Moving On

I recently accepted a Divine Call to serve another congregation. There is a lot that comes with that, and once a call is accepted, things move at a rapid pace. Since then, my family and I have sold our house, said goodbye to a church that we love, traveled to the Great White North, lived with parents, bought a new house, backed out of it, bought a different house, moved in, been welcomed to a new congregation, all while expecting our third child. Moving entails a lot of effort, a lot of logistics, and amid all the mechanical parts, emotions also come with leaving. It really struck me upon leaving our first home. The place our daughter took her first steps. The place we brought our son home. The place where we had dance parties, wrestling matches, happy hours, and spur-of-the-moment gatherings was no longer ours. The house that we filled with memories sat empty, except for the keys and garage door opener on the counter. As my wife and children left ahead of me, I took a moment to simply look around. I walked through the empty rooms and replayed our life like a movie in my mind. Then it happened. The levies broke, and I admit it: I cried. Like, ugly cried. It wasn’t grief, per se, or sorrow. But something else. It was the culmination of saying goodbye to so many people I loved, so many friends I cherished, and so many wonderful moments that took place. Maybe even a deep seeded fear of the unknown and what the future would bring.  
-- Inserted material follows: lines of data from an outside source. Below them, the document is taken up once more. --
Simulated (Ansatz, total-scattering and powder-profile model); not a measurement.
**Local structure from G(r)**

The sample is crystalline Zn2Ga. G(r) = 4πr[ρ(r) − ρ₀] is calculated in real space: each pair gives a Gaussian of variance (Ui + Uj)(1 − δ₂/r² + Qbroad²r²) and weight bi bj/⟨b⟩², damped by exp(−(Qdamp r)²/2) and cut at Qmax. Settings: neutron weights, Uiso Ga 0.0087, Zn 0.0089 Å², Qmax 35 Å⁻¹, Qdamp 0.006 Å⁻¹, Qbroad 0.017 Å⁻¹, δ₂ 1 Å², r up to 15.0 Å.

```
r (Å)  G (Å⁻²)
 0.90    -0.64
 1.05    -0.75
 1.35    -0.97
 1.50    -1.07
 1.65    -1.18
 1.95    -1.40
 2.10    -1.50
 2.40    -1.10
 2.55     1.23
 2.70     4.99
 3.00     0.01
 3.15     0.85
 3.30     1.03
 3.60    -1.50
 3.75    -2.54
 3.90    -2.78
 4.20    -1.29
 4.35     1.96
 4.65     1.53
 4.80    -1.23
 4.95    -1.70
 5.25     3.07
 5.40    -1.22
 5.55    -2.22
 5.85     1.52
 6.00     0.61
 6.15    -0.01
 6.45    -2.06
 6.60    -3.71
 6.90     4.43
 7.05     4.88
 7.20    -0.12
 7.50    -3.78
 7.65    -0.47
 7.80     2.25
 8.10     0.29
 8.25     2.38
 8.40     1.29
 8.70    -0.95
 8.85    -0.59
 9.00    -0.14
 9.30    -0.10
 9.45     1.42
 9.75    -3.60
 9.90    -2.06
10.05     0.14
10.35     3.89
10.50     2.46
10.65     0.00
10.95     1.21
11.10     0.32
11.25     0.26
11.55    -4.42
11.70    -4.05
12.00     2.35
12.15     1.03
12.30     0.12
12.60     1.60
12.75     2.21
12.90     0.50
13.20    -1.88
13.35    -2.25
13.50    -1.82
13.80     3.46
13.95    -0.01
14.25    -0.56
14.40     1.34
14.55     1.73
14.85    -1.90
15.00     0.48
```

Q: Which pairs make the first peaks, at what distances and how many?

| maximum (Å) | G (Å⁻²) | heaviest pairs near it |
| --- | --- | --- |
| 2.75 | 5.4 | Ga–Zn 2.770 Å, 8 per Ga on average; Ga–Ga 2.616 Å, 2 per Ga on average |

On my last Sunday at my previous church, I got a glimpse into what Paul felt as he left the church in Ephesus, one that ended with affectionate weeping. Saying goodbye is something my wife and I have experienced a lot. This wasn’t the first time we moved. It wasn’t our first time leaving. We have left family and friends to go to the Seminary. We left the Seminary for vicarage. We left vicarage to go back to school. We left the Seminary to go to the parish. Each time we left there was a sadness that came with it in remembering what once was and a deep seeded fear of what was next. In all these things I have learned something, a beautiful lesson in faith. It is something that found itself in my last sermon at my last parish. For the Christian, even while there are so many unknowns, there is a constant, there is a place that is a comfort, and there is a home. There is the Church. 

I left a congregation, but I also joined a new one where I am now serving as their pastor. During the times when I miss the people I left, there is a great comfort that we are all part of Christ’s Church and that one day we will be united in glory. Christ’s Church is something that serves as a solid foundation when life is filled with changes, moves, transitions, and uncertainties. In Christ’s Church, there is certainty in what to expect. Christ’s Church is the rock on which we can anchor ourselves. We can expect to go and hear the Word of God proclaimed in its purity. We can go and expect to receive the gifts of grace. We can go and expect to be welcomed with open arms. This is the beauty of the Church; it is a rock in an uneasy world. I know, the church has its issues. It has its flaws, and it has its warts. Yet underneath all of that, it is still the only hope, the only safe harbor, and the only sure thing in this world. It is now and will be until Christ unites His Church.

Moving is tough. Transitions are tough. But all of it is a little less tough when you find the faithful gathering of God’s people.